Analyzing where technology will go should be done with the same mindset as analyzing the direction of financial markets: with skepticism, an open-mind, and an acceptance that predictions are largely impossible. This makes business planning difficult, but some trends are on a more sustained path than others. The demand for cloud computing is certain, helped by the growth of services like Pinterest, Dropbox, and Netflix. This observation was supported by growth on AWS, or Amazon Web Services. Amazon.com fueled its growth with aggressive pricing and rapid deployment times.

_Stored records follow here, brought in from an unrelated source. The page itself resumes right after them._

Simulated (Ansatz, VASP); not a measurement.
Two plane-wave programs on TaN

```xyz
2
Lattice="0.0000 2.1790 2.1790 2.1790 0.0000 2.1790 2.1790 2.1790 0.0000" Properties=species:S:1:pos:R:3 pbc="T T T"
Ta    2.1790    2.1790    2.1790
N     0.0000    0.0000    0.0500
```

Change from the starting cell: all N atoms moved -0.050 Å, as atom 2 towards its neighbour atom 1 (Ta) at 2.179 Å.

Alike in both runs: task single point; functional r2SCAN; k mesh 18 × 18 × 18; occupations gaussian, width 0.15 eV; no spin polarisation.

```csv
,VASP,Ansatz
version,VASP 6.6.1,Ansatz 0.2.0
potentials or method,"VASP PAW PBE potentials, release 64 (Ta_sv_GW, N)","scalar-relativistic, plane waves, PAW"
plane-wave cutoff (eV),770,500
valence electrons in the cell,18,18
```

There are three trending topics making the news in recent weeks. We all seem to think the outcome of these trends are predictable, even though it is not entirely clear how things will play out. In attempting to forecast, first ask questions.
1. Galaxy Nexus 7
Google entered the tablet market by announcing Android 4, also known as Jelly Bean. The Google Android tablet, priced at a competitive $199, will run the latest Android system. Not to be outdone, Apple is rumored to be releasing a 7-inch tablet. Apple reported exceptionally strong earnings, helped by demand for its 4S phone and its iPad. “The New” iPad does not seem so new, with Google under-pricing Apple by more than a two-fold.
Will Nexus 7 successfully dethrone Apple’s dominance in tablets?
2. RIM “Death Spiral”
Research in Motion traded close to 80% below its 52-week high after reporting earnings that were worse than anyone predicted. That RIM was late in responding to Android’s invasion is a tiring but valid story. Currently, RIM is facing deterioration in margins due to Blackberry 10, a consequence of the “Osbourne Effect.” Its earnings were weak because the company sold more lower-end devices than the more expensive models.
In the short-term, RIM could do a number of things to stem its short-term decline:
I. Explain why Blackberry 10 is Delayed
II. Release Blackberry ‘Alpha’ on the Playbook
III. License Blackberry Messenger (“BBM”) to Windows Phone 7/8 and Google Android
IV. Pay 3rd Parties to Build Apps
V. Have a Plan ‘B’
VI. Offer Upgrade Path for Consumers buying Blackberry 7
VII. Focus on Core Strengths in the Interim
Will RIM be here next year?
3. Google+ vs. Facebook
Speaking from personal experience, something is happening to Facebook. After the company went public, activity on Facebook dropped dramatically. Seasonality may have something to do with it: in “liking” versus being outside in the summer, summer wins. Facebook also enforced email addresses on its users with negative reception, and will soon make “timeline” mandatory, to encourage users to keep coming back. Google+ appears to be yielding greater interactivity. Google shows “What’s Hot” posts on the stream effectively. My number of followers grew from under 100 to over 250.
Many Google+ notifications:
Google also added an events page to “celebrate what matters with the people who matter most.”
Even though your friends may not be on Google+, will you consider using it?